Celebrated film director Oliver Stone’s documentary, Nuclear Now: Time to Look Again, made its Canadian debut at Toronto’s Hot Docs festival last month.
The film was co-written and directed by Stone, who is known for his long major motion picture career that includes Academy Awards for Midnight Express, Platoon and Born on the Fourth of July.
Stone is the latest to add his voice to a groundswell of support for nuclear that includes environmentalists, politicians and policymakers calling for a change of opinion. The film’s website says “Nuclear Now explores the possibility for the global community to overcome the challenges of climate change and energy poverty to reach a brighter future through the power of nuclear energy.”
A 2022 report by the International Energy Agency (IEA), titled Nuclear Power and Secure Energy Transitions, states that as an established large-scale low emissions energy source, nuclear is well placed to help decarbonize electricity supply, adding that extending nuclear plants’ lifetimes is an indispensable part of a cost-effective path to net zero by 2050.
While other parts of the world have either turned their back on the net zero benefits of nuclear power and are facing dire consequences (Germany going back to coal) or just now identifying the need to revisit plant closures (United States), Ontario has a head start in ensuring a clean-energy future through large-scale nuclear operation and refurbishment.

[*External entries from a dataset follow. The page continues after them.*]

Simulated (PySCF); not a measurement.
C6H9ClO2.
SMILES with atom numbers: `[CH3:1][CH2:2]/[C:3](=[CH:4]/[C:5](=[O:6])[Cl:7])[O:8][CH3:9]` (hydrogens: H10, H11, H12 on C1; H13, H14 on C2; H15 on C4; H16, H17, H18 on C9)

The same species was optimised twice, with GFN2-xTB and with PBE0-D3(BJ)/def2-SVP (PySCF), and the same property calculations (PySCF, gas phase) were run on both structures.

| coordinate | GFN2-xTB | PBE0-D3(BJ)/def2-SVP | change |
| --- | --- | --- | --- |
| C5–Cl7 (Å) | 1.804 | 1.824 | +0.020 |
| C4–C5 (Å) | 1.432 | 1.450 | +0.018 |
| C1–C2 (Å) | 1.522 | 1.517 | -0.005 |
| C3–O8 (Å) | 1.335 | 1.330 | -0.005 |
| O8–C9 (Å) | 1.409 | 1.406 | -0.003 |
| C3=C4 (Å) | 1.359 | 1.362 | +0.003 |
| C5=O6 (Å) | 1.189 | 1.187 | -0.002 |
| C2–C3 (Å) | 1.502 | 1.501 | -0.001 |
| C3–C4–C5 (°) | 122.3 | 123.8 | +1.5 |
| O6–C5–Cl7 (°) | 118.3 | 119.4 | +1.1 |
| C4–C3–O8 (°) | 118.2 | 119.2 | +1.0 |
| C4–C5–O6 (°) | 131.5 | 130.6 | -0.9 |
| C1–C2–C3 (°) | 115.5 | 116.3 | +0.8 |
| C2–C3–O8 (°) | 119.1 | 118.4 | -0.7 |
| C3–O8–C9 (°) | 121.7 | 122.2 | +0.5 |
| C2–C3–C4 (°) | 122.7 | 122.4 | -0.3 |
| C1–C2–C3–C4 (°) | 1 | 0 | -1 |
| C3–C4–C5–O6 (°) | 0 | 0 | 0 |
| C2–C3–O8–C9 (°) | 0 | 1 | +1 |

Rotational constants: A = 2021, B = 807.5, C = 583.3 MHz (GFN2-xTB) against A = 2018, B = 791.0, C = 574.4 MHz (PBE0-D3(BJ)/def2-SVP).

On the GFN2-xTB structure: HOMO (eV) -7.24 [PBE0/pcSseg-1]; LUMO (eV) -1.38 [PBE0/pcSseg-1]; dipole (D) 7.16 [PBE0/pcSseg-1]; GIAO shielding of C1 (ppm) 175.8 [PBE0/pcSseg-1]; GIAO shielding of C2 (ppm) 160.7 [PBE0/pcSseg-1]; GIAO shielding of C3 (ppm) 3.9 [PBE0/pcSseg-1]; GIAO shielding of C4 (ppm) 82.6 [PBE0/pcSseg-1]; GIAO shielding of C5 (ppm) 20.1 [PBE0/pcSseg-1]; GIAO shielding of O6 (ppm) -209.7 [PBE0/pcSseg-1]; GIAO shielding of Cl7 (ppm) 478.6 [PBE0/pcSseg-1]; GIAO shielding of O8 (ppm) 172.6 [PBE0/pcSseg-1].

Bruce Power and its partners are advancing the province’s largest clean energy project with the Major Component Replacement (MCR) program to refurbish Units 3-8 over the next decade.
The first Bruce Power MCR outage in Unit 6 is on track for completion later this year and over the past month saw the substantial construction phase completed and fuel being loaded back into the core as return-to-service activities continue.
Unit 3 was taken offline March 1st for de-fuelling, with bulkhead installation and the Primary Heat Transport system ‘drain and dry’ as the next steps in the project prior to starting construction activity, which begins with major component disassembly later this quarter.
Bruce Power’s Life-Extension Program and MCR Project will extend the operational life of each reactor by 30 to 35 years and, as a result, help mitigate the predicted increase in greenhouse emissions intensity of the electricity grid, while also injecting $4 billion into the Ontario economy each year and supporting 22,000 jobs.
It’s clear on a local, provincial, national and international level that it’s nuclear’s time to shine under the bright lights in the fight against climate change as part of a clean energy mix.
To Stone’s point with his documentary, nuclear is actually a feel-good story.
Bruce Power was the Presenting Sponsor for Nuclear Now as part of the Blue Mountain Film Festival on June 3rd.